Meaning of “investment company”N.I.

274.—(1) In Article 273 “investment company” means a public company which has given notice in the prescribed form (which has not been revoked) to the registrar of its intention to carry on business as an investment company, and has since the date of that notice complied with the requirements specified in paragraph (2).

(2) Those requirements are—

(a)that the business of the company consists of investing its funds mainly in securities, with the aim of spreading investment risk and giving members of the company the benefit of the results of the management of its funds,

(b)that none of the company's holdings in companies (other than those which are for the time being investment companies) represents more than 15 per cent. by value of the investing company's investments,

(c)that[F6 subject to paragraph (2A),] distribution of the company's capital profits is prohibited by its memorandum or articles,

(d)that the company has not retained, otherwise than in compliance with this Part, in respect of any accounting reference period more than 15 per cent. of the income it derives from securities.

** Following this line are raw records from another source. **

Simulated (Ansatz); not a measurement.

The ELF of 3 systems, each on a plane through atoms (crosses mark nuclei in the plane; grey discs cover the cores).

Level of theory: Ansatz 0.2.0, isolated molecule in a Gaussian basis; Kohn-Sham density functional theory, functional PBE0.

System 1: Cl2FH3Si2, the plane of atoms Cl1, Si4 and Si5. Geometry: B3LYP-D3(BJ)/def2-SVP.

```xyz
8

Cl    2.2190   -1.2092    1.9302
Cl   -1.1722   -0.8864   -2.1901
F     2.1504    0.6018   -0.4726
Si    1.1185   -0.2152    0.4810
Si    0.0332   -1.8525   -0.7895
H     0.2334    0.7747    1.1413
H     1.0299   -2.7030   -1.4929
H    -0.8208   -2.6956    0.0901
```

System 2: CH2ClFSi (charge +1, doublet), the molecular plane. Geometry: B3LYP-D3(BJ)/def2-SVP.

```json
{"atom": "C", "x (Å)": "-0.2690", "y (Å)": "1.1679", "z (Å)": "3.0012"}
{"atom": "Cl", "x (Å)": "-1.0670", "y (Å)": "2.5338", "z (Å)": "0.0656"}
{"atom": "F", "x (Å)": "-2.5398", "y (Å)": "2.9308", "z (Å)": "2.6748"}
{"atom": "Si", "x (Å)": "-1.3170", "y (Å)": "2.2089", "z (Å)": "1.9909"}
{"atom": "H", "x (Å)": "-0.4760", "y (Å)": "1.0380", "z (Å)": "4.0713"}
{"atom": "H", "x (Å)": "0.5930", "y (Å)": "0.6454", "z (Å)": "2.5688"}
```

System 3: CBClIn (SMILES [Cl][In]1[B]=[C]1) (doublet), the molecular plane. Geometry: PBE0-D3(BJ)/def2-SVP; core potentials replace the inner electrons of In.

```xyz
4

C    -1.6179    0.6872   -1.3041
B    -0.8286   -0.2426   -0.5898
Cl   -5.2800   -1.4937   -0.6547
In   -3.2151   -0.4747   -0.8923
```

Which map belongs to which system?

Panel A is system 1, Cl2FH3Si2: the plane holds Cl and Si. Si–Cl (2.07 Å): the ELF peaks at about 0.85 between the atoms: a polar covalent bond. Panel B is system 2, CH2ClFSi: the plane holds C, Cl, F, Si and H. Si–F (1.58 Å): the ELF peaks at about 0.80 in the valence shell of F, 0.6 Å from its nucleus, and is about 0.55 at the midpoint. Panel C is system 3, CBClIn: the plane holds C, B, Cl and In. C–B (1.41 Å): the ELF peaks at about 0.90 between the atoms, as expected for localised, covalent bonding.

[F6(2A) An investment company need not be prohibited by its memorandum or articles from redeeming or purchasing its own shares in accordance with Article 170 or 172 in Chapter VII of Part VI out of its capital profits.]

(3) Notice to the registrar under paragraph (1) may be revoked at any time by the company on giving notice in the prescribed form to the registrar that it no longer wishes to be an investment company within the meaning of this Article; and, on giving such notice, the company ceases to be such a company.

[F7(4) Subsections (1A) to (3) of section 842 of the Income and Corporation Taxes Act 1988 apply for the purposes of paragraph (2)(b) as for those of subsection (1)(b) of that section.]

F6SR 2004/22

Extension of Articles 273 and 274 to other companiesN.I.

275.—(1) The Department may by regulations extend the provisions of Articles 273 and 274 (with or without modifications) to companies whose principal business consists of investing their funds in securities, land or other assets with the aim of spreading investment risk and giving their members the benefit of the results of the management of the assets.

(2) Regulations under this Article shall not be made unless a draft of the regulations has been laid before, and approved by a resolution of, the Assembly.

Realised profits of insurance company with long term businessN.I.

276.—(1) Where[F8 an authorised insurance company] carries on long term business—

[F9(a)any amount included in the relevant part of the balance sheet of the company which represents a surplus in the fund or funds maintained by it in respect of that business and which has not been allocated to policy holders[F8 or, as the case may be, carried forward unappropriated, in accordance with asset identification rules made under section 142(2) of the Financial Services and Markets Act 2000], and]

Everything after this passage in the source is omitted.